1.2. Remote/guided participation

Firstly, there are those experiments where wide consultation amongst team members is required during an experimental run, and those team members can be distributed between continents. Secondly, the gulf between those countries that have synchrotron and neutron facilities and those that do not can be lessened if much wider participation could be organized. Thirdly, more complex experiments might be attempted if direct participation is established.
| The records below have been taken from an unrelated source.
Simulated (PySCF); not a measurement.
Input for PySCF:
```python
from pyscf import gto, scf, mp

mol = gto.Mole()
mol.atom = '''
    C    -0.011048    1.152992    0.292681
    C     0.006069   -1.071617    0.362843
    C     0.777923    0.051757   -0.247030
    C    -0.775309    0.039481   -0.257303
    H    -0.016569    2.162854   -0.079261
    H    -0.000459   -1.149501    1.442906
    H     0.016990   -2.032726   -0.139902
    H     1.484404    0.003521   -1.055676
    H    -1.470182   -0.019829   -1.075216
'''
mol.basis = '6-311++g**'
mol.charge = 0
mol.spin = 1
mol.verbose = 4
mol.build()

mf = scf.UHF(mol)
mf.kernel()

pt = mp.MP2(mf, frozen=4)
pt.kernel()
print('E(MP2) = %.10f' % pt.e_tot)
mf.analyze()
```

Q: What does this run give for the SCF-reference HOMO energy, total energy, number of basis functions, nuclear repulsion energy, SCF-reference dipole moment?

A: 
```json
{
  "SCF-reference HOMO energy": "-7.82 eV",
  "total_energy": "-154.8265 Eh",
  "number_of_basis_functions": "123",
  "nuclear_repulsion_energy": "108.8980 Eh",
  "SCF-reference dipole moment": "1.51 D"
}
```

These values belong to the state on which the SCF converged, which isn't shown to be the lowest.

1.2.1. Short review of remote experiment systems

Pre-delivery of samples and robotic sample loading has been pioneered especially at Stanford Synchrotron Radiation Laboratory (SSRL) (González et al., 2005[González, A., Cohen, A., Eriksson, T., McPhillips, S., Moorhead, P., Narevicius, J., Sharp, K., Smith, C., Song, J. & Soltis, S. M. (2005). Synchrotron Rad. News, 18, 36-39.]). This has thus far not included internet audio link-up owing to firewall restrictions on the software that can be permitted at Stanford Linear Accelerator (SLAC) (S. M. Soltis, personal communication). In Australia a web-based system, including access specifically to a Bruker diffractometer, as described here, has been initiated (Atkinson et al., 2006[Atkinson, I. M., du Boulay, D. J., Chee, C., Chiu, K., King, T., McMullen, D. F., Quilici, R., Sim, N. G. D., Turner, P. & Wyatt, M. (2006). Proceedings of the IEEE International Conference on e-Science and Grid Computing (e-Science 2006), December 2006, Amsterdam, The Netherlands.]). At centralized facilities with conventional X-ray source diffractometers both in the UK and in the USA, a seamless distributed computing approach has been used involving the GRID to provide remote secure visualization, monitoring and interaction with the laboratory and the diffraction experiment, supervision and input to the data workup and analysis processes, and to enable dissemination and further use of the resulting structural data (Coles et al., 2005[Coles, S. J., Frey, J. G., Hursthouse, M. B., Light, M. E., Meacham, K. E., Marvin, D. J. & Surridge, M. (2005). J. Appl. Cryst. 38, 819-826.]; Bramley et al., 2006[Bramley, R., Chiu, K., Devadithya, T., Gupta, N., Hart, C., Huffman, J. C., Huffman, K., Ma, Yu. & McMullen, D. F. (2006). J. Chem. Inf. Model. 46, 1017-1025.]). In the microscopy community there is the Argonne National Laboratory `AAEM TPM Collaboratory TelePresence Server' ( ), which is one of the remote collaboration tools enabled by means of a server for `TelePresence Observation Modes in Scientific Research Environments'. At this microscopy facility each of their TelePresence server windows is organized as a module, which is linked into a thin client web-enabled page.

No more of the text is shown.